Winter is on the way

Stuart Thompson Landscapes 0 Comments

From the dusting of frost across the meadows this morning it is clear that winter is on the way. It was a glorious morning to be out and about doing some photography.

The mist was rising off the River Wey as the sun peaked through the trees slowly heating everything up making the frost that covered meadows recede. Joggers, dog walkers and people out for an early morning stroll… They all stopped to take a breath and admire the beauty of the morning.

Winter is on the way

My top 5 tips for keeping your camera working when winter is on the way

If you’ve ever spent enough time around a camera on those cold mornings when winter is on the way, you’re sure to have battled against keeping the lens clear, battery life and cold equipment.

1. Acclimatise your gear.

Condensation is a particularly troublesome problem for photographers. Just like your rear view mirror fogs up when you get inside your car because of your body heat and breathing, condensation can fog up your camera lens and the inside of your camera when temperatures change rapidly. Our first instinct is to take the camera out of the car last, after we’ve prepped our bags and ourselves, but it’s actually good practice to take your camera out first. Keep your camera outside for about 15 minutes to acclimate to the weather before you even turn it on, this will help prevent condensation fogging your lens and viewfinder.
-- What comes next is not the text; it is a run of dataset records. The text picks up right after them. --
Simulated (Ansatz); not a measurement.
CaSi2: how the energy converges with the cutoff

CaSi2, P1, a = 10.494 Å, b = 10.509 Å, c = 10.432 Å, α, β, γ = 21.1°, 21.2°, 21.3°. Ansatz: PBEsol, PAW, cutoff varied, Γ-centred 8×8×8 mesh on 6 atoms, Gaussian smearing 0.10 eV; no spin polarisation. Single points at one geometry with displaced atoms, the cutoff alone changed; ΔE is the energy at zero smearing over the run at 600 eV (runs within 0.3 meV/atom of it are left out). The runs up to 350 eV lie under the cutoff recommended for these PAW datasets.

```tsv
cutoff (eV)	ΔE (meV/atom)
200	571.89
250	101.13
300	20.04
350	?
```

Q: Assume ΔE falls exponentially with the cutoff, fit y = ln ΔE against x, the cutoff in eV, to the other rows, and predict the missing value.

2. Keep the camera in the boot of the car

When you are driving around, or heading to a place you plan to photograph, keep your camera and lenses in the boot of your car. That will keep them out of the air conditioning, and allow them to acclimate to the outside temperature and humidity. Sometimes, however, you want to keep your camera handy in case you come across a great shot. In that case, keep the AC off and roll the windows down. All you are doing is keeping your camera and lens out of the air conditioning so that they acclimate to the temperature and humidity outside.

 3. Keep spare batteries somewhere warm.
Keep extra batteries near your body to keep them warm. As batteries get cold, they die faster so you will need to switch out your batteries more frequently. Once these ‘dead’ batteries warm up, they will still work so I often find myself rotating these batteries.

4. Minimize Lens Changes

In an ideal world having one lens per camera body would the best solution. Few people outside of the professional circle have this luxury, so it is important to minimise the number of times you change lenses when in the field.

5. Whatever you do… Don’t forget the gloves

Trying to operate camera equipment with cold fingers is cumbersome and damn near impossible. So be sure to remember thos gloves to keep you fingers warm on those cold mornings when winter is on its way.